When I reached in the pocket behind the driver’s seat, my hand found a confusing tangle of different shapes and sizes. From the hard round beads of a strand of a necklace, to the the hard corners of a deck of cards, my fingers read the brail of a three year old’s heart. I had mistakenly stumbled upon the treasures she had tucked carefully away for safe keeping. A pastel Yogurtland spoon licked clean, daddy’s favorite cherry flavored chapstick, a small oval stone were among the trinkets she had ferreted away in her secret hiding spot in our family’s minivan.
Anyone else gazing on this collection would see clutter, even trash, but in them I saw the joy of a three year old. I saw the time we stayed up way past bedtime on a sticky, hot night for a frozen treat with rainbow sprinkles, or daddy reaching in his pocket to sacrifice his chapstick to an impatient toddler. I saw long walks searching for smooth flat rocks to paint for our garden, and the necklace her cousin gave her along with a kiss, last time we pulled out of their driveway.

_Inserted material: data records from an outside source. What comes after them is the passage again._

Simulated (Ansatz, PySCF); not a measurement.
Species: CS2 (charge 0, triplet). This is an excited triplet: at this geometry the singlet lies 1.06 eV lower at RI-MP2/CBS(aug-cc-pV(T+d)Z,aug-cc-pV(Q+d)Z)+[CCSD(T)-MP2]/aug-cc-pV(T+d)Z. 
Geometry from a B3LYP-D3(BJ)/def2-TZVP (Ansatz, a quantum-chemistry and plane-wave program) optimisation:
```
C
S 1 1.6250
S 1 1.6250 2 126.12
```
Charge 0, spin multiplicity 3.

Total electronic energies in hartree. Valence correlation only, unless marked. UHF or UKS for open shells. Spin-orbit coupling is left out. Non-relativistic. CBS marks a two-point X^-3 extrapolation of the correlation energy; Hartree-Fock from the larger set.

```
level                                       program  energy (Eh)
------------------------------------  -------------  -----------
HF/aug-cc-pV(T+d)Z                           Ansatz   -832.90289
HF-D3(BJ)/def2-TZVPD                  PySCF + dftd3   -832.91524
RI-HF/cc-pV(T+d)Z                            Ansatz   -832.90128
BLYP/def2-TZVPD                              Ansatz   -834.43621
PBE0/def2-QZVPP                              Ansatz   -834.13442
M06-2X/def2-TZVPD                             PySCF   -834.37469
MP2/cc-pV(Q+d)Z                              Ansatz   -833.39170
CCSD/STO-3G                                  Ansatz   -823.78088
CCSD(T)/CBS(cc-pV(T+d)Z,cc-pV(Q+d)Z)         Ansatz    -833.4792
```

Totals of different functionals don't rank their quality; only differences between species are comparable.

This random mess formed an unexpected beauty, like the tangled nest of bedhead hair when she stumbles into my room early in the morning, or the art she creates for me with bold crayon scribbles. Each trinket formed a string that tied to a bright helium balloon of memory that floated in my consciousness and made me smile.
As I went about my day today, my time was consumed with executing one task after another in an endless stream of to do’s. With kids, it doesn’t take long before my to do’s are undone again. Its easy to become exhausted and for my emotional tank to hit empty. It can begin to feel like my life is a random jumble of activity as I whirl from one task to the next.
But amid the activity, God reminds me to slow down and appreciate the treasures tucked among the everyday moments.
Tonight I had my hands in soapy water, while my daughter perched on a stool at the kitchen counter coloring. “Mom draw with me!” she pleaded, in a voice a decibel louder than necessary. I almost put her off with a promise of “later,” but then I realized that “later” isn’t a good time either. There will always be laters, but there will also always be dirty dishes, counters with crumbs and footprints on floors. I dried off my hands and picked up the purple crayon. My eyes curved around her smile and traced the tips of her pointed toes, Then I pressed the sticky wax onto the scrap of paper and drew an “I” and a “U” with a heart in the middle.
As a kid, I doodled hearts on everything. I “heart” trolls and I “heart” Hello Kitty. As a teen I used hearts to dot my “i’s” and to finish my notes. But as an adult, my pen usually has time for only the serious business of signing checks and scrolling out grocery lists and chores. Its funny how as kids we are so eager to take on responsibilities, until we become so responsible that we forget how to be kids again. Finding my daughter’s pocket of treasures reminds me that the whimsical, even silly things in life are valuable too. It reminds me that just because I am a responsible adult, doesn’t mean I should give up coloring and doodling, giggling and relishing. Because I can cram my day full of to do’s that eventually become undone anyway, or, I can find opportunities for hidden moments that form memories, and shape hearts.